That one is also not applicable to the humans we are referencing when we say it.

We are absolutely capable of lifelong learning and changing our behaviour, overcoming addictions etc. Most of the time it’s just that we don’t want to.

Getting back to The Bug, another one that definitely doesn’t work (and probably doesn’t for most dogs) is the old ‘her bark is worse than her bite.’

Of course, when people use this phrase, what they’re trying to say is ‘don’t worry, my dog is not going to bite you.’

As someone who has been (inadvertently) bitten (that’ll teach me to try to break up a dog fight) I can definitely attest her bite is worse than her bark.

Generally speaking, dogs have powerful jaws and sharp teeth. A barking dog may be more prone to accepting belly rubs than biting, but if they were to bite for some reason, it’s safe to say it’s going to be worse.

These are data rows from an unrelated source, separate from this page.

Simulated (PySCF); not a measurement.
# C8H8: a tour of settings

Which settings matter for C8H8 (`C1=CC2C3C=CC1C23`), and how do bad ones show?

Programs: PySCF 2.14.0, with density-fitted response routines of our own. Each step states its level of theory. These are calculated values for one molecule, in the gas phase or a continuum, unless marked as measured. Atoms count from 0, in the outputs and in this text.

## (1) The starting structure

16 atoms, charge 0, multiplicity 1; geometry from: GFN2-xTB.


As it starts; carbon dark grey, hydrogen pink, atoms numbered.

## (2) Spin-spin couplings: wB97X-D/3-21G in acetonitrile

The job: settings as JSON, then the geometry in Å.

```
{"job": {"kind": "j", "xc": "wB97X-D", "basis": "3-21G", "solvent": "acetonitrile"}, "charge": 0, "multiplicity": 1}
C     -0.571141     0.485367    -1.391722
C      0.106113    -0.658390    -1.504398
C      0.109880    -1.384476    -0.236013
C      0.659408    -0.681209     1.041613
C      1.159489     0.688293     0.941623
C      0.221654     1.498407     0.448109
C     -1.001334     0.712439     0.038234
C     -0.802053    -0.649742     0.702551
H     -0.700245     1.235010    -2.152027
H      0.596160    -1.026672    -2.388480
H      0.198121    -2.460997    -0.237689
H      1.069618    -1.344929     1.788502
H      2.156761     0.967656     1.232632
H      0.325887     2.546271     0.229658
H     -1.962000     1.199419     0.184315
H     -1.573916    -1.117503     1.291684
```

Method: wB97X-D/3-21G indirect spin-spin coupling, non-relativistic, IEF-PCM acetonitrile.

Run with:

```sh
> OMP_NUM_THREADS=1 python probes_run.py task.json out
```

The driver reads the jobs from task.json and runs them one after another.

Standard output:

I will end with ‘doggy bag.’ We all know people are not taking home food from the restaurant for the dog, they’re taking it home for themselves. Perhaps there was a time when there was a stigma to it, but that seems to have been lost.

Personally, I never used to take a doggy bag because I knew the leftovers would just sit in my fridge until I threw them out.

Now that I have the lovely Lady, though, I have revisited that policy. And she is very grateful for that.